Header background

The state of site reliability engineering: SRE challenges and best practices in 2023

Site reliability engineering (SRE) has become increasingly important to organizations looking to keep up with the rapid pace of digital transformation. Now more than ever, customers expect high-quality, reliable digital services that offer seamless user experiences. SRE ensures dependability and consistency throughout digital environments, providing the framework for which organizations can continuously deliver these ideal experiences to customers.

Dynatrace product marketing director of DevOps Saif Gunja hosted the 2023 State of SRE webinar. Joining Gunja for the webinar were SREs Danne Aguiar from Kyndryl, Hilliary Lipsig from Red Hat, and Stephen Townshend from SquaredUp. They discussed best practices, emerging trends, effective mindsets for establishing service-level objectives (SLOs), and more. Together, the host and panelists offered their insights into how organizations can enhance their SRE efforts.
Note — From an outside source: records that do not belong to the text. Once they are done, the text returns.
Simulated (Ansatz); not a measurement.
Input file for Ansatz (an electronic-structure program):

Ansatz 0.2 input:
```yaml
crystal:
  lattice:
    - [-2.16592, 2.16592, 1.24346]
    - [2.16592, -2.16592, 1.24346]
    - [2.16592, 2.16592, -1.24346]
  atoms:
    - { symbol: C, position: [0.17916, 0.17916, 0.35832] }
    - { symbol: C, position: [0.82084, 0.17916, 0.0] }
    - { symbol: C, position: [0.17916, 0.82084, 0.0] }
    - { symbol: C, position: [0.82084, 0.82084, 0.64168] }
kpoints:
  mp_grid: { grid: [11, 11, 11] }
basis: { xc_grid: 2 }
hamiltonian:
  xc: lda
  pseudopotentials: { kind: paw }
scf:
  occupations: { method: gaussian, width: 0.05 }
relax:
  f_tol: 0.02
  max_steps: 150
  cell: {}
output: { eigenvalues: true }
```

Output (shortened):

Effective site reliability engineering requires enterprise-wide transformation

Without a unified understanding of SRE practices, organizational silos can quickly form between departments. Lack of collaboration leads to siloed observability data and leaves teams with little information to work from when attempting to deliver value. Without mature SRE adoption practices, productivity suffers.

A cultural shift that embraces SRE is key to breaking these silos. The panelists emphasized the necessity of an organization-wide cultural shift towards SRE adoption. They also underscored the importance of top-down approval for cultural transformation. “[Without executive approval], you hit a ceiling,” said Townshend. “You just can’t make any traction because of competing priorities.”

Gunja agreed. “If it’s not a cultural change, if it’s not coming from the top-down, most likely it will fail,” he said. “And even if it does come from the top down, there are still a lot of hurdles to cross.”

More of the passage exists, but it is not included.